That afternoon, the school’s principal, Angie Ness, came out to greet the crowd carrying a small copper box. Ness explained that a former maintenance worker, known affectionately as Engineer Mike, had discovered the box, encased in  a cement block, when an addition to the school was under construction in 2014.  
 “Mike took a sledge hammer to block and when it came apart this box, a time capsule from 1954, popped out. We thought this centennial celebration would be the right time to open the capsule,” Ness said.

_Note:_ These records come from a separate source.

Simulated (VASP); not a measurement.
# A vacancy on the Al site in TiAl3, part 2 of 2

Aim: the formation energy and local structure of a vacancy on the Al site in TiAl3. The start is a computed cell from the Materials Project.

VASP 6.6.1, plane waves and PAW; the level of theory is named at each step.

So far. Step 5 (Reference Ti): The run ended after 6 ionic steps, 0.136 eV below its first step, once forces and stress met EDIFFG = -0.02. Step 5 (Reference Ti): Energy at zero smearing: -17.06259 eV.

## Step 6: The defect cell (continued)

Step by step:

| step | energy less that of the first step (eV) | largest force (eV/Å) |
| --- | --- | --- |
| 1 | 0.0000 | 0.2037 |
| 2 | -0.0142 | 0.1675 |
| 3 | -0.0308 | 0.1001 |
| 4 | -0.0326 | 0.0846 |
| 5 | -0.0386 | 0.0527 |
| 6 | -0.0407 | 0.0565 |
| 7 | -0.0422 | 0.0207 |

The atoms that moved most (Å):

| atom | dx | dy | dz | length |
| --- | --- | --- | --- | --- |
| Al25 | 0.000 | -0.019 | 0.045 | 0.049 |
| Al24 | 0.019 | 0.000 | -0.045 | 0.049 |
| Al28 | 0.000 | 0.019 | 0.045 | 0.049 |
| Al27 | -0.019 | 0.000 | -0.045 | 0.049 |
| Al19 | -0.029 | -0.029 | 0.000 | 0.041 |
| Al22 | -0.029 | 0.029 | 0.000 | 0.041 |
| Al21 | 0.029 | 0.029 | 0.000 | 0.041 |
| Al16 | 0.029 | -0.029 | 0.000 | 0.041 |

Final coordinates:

The crowd cheered as Ness pried open the box that had been hidden away at the school for 60 years. Inside she discovered a Minneapolis Tribune newspaper dated Sept. 2, 1954. The headline story on the front page told about a U.S. Senate investigation of Wisconsin Senator Joseph McCarthy, a controversial anti-Communist crusader. Inside the paper, in the sports session, the Tribune reported on the Minneapolis Millers 9 to 7 victory over the Kansas City Blues at Nicollet Park. The capsule also included a Minneapolis school directory for a 1953-54 and a September Time magazine  featuring the Italian film star Gina Lollobrigida on the cover.
 No time capsules were hidden away  when Audubon was built in 1924. But the South Minneapolis school did have a  treasure trove of early historic artifacts  that remained out of sight for 70 years.  The artifacts were discovered in 1995 by Lonnie Jaworski, a carpenter who was sprucing up one of the school classrooms. “He had just removed a blackboard when a dozen drawings dropped from behind the board,” The Southwest Journal reported. “Jaworski glanced at them and realized he wasn’t looking a waste paper. Each drawing, by an Audubon student was signed and most were dated 1925.”
One drawing depicted school rules; declaring that students should be kind, respectful and quiet in the halls. Another told about a new street built in from of the school that replaced an earlier unstable roadway built on peat. A third was a drawing a football player wearing a leather helmet.
When Audubon was built in 1924,  it served an attendance zone at the west end of the Linden Hills neighborhood.   Linden Hills, one of the city’s oldest  neighborhoods, traced its origins to the late 19th century when it was a small residential enclave overlooking Lake Harriet.  
By the mid-1920s, the Linden Hill residential district had expanded along the route of the Como Harriet street car line at 44th Street, reaching the western city limits at France Avenue. That expansion prompted the Minneapolis Board to build the new school to serve an attendance zone that was not yet fully developed.  
By 1930, many blocks were filled in with houses built during the economic boom years that preceded the Great Depression.  The Depression, followed by the war years of the 1940s, slowed Linden Hills’ further development. That slowdown continued until the post-war period when a construction spurt brought new families with school age children  to the Audubon district. The School Board responded to the school’s burgeoning enrollment by building Audubon’s 1954 addition. Sixty years later, a second addition would be added.
The 1954 addition honored the school’s namesake, John James Audubon,  the famous American naturalist known for his drawings and paintings of American birds. The hallway in the school’s new section was decorated with ceramic tiles depicting Audubon’s  birds.
The tiles are still there but the school’s ties to the famous naturalist  were severed in 2000 when Audubon was paired with Fulton School at 49th and Vicent. Both were renamed Lake Harriet Community School with the former Audubon identified as the Lower Campus and the former Fulton designated the Upper Campus. Today, the Lower Campus serves children from kindergarten through second grade.
“Our school may have a relatively new name, but it has a proud history,” Ness says. “The  building has been here for 100 years, but this school is much more than a building.  It is really a center – a focal point – of this community. It serves as the heart of the neighborhood where families come together. They  get know one another. They are able to make long lasting friendships.
“The anniversary has been important to so many of us because it has given us this opportunity to celebrate our community and 100 years of learning at this special place.”
Editor’s note: Author Iric Nathanson attended the school he wrote about.